Create an SLO

Important

For Observability serverless projects, The Editor role or higher is required to create SLOs. To learn more, refer to Assign user roles and privileges.

For Elastic Stack, to create and manage SLOs, you need an appropriate license, an Elasticsearch cluster with both transform and ingest node roles present, and SLO access must be configured.

To create an SLO, find SLOs in the main menu or use the global search field:

If you’re creating your first SLO, you’ll see an introductory page. Click the Create SLO button.
If you’ve created SLOs before, click the Create new SLO button in the upper-right corner of the page.

From here, complete the following steps:

Define your service-level indicator (SLI).
Set your objectives.
Describe your SLO.

Note

For Elastic Stack, the cluster must include one or more nodes with both ingest and transform roles. The roles can exist on the same node or be distributed across separate nodes. On Elastic Cloud Hosted deployments, this is handled by the hot nodes, which serve as both ingest and transform nodes.

Define your SLI

The type of SLI to use depends on the location of your data:

Custom KQL: Create an SLI based on raw logs coming from your services.
Timeslice metric: Create an SLI based on a custom equation that uses multiple aggregations.
Custom metric: Create an SLI to define custom equations from metric fields in your indices.
Histogram metric: Create an SLI based on histogram metrics.
APM latency and APM availability: Create an SLI based on services using application performance monitoring (APM).

Custom KQL

Create an indicator based on any of your Elasticsearch indices or data views. You define two queries: one that yields the good events from your index, and one that yields the total events from your index.

Example: You can define a custom KQL indicator based on the service-logs index with the good query defined as nested.field.response.latency <= 100 and nested.field.env : “production” and the total query defined as nested.field.env : “production”.

When defining a custom KQL SLI, set the following fields:

Index: The data view or index pattern you want to base the SLI on. For example, service-logs.
Timestamp field: The timestamp field used by the index.
Query filter: A KQL filter to specify relevant criteria by which to filter the index documents.
Good query: The query yielding events that are considered good or successful. For example, nested.field.response.latency <= 100 and nested.field.env : “production”.
Total query: The query yielding all events to take into account for computing the SLI. For example, nested.field.env : “production”.
Group by: The field used to group the data based on the values of the specific field. For example, you could group by the url.domain field, which would create individual SLOs for each value of the selected field.

Custom metric

Create an indicator to define custom equations from metric fields in your indices.

Example: You can define Good events as the sum of the field processor.processed with a filter of "processor.outcome: \"success\"", and the Total events as the sum of processor.processed with a filter of "processor.outcome: *".

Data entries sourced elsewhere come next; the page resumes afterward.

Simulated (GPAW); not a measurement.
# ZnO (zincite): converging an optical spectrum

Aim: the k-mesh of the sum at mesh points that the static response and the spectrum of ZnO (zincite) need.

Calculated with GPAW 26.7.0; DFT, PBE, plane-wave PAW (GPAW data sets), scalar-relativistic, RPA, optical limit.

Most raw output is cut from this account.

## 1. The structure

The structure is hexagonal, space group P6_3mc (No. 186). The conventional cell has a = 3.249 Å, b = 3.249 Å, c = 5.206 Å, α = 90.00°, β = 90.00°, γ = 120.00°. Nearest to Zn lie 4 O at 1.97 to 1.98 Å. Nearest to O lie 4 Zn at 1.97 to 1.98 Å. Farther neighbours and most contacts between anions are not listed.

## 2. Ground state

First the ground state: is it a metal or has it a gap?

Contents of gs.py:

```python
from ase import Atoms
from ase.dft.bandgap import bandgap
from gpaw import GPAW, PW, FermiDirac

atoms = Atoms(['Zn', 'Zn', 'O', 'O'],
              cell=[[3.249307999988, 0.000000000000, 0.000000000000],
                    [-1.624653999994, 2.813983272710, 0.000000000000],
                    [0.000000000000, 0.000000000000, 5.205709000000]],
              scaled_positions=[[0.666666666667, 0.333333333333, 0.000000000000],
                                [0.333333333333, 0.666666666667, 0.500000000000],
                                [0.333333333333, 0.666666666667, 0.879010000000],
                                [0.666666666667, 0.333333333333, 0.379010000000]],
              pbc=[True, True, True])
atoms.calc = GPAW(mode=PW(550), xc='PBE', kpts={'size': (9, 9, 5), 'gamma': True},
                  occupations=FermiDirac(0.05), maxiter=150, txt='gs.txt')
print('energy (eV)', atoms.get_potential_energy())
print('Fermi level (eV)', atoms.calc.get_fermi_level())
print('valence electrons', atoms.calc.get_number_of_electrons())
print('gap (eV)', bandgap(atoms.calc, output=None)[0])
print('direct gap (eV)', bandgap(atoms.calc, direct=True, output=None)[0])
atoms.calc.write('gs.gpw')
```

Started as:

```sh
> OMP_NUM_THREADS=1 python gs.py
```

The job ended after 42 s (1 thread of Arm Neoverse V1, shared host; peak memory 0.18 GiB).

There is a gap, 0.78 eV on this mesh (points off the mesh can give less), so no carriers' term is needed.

When defining a custom metric SLI, set the following fields:

Source
- Index: The data view or index pattern you want to base the SLI on. For example, my-service-*.
- Timestamp field: The timestamp field used by the index.
- Query filter: A KQL filter to specify relevant criteria by which to filter the index documents. For example, 'field.environment : "production" and service.name : "my-service"'.
Good events
- Metric [A-Z]: The field that is aggregated using the sum aggregation for good events. For example, processor.processed.
- Filter [A-Z]: The filter to apply to the metric for good events. For example, "processor.outcome: \"success\"".
- Equation: The equation that calculates the good metric. For example, A.
Total events
- Metric [A-Z]: The field that is aggregated using the sum aggregation for total events. For example, processor.processed.
- Filter [A-Z]: The filter to apply to the metric for total events. For example, "processor.outcome: *".
- Equation: The equation that calculates the total metric. For example, A.
Group by: The field used to group the data based on the values of the specific field. For example, you could group by the url.domain field, which would create individual SLOs for each value of the selected field.

Timeslice metric

Create an indicator based on a custom equation that uses statistical aggregations and a threshold to determine whether a slice is good or bad. Supported aggregations include Average, Max, Min, Sum, Cardinality, Last value, Std. deviation, Doc count, and Percentile. The equation supports basic math and logic.

Note

This indicator requires you to use the Timeslices budgeting method.

Example: You can define an indicator to determine whether a Kubernetes StatefulSet is healthy. First you set the query filter to orchestrator.cluster.name: "elastic-k8s" AND kubernetes.namespace: "my-ns" AND data_stream.dataset: "kubernetes.state_statefulset". Then you define an equation that compares the number of ready (healthy) replicas to the number of observed replicas: A == B ? 1 : 0, where A retrieves the last value of kubernetes.statefulset.replicas.ready and B retrieves the last value of kubernetes.statefulset.replicas.observed. The equation returns 1 if the condition A == B is true (indicating the same number of replicas) or 0 if it’s false. If the value is less than 1, you can determine that the Kubernetes StatefulSet is unhealthy.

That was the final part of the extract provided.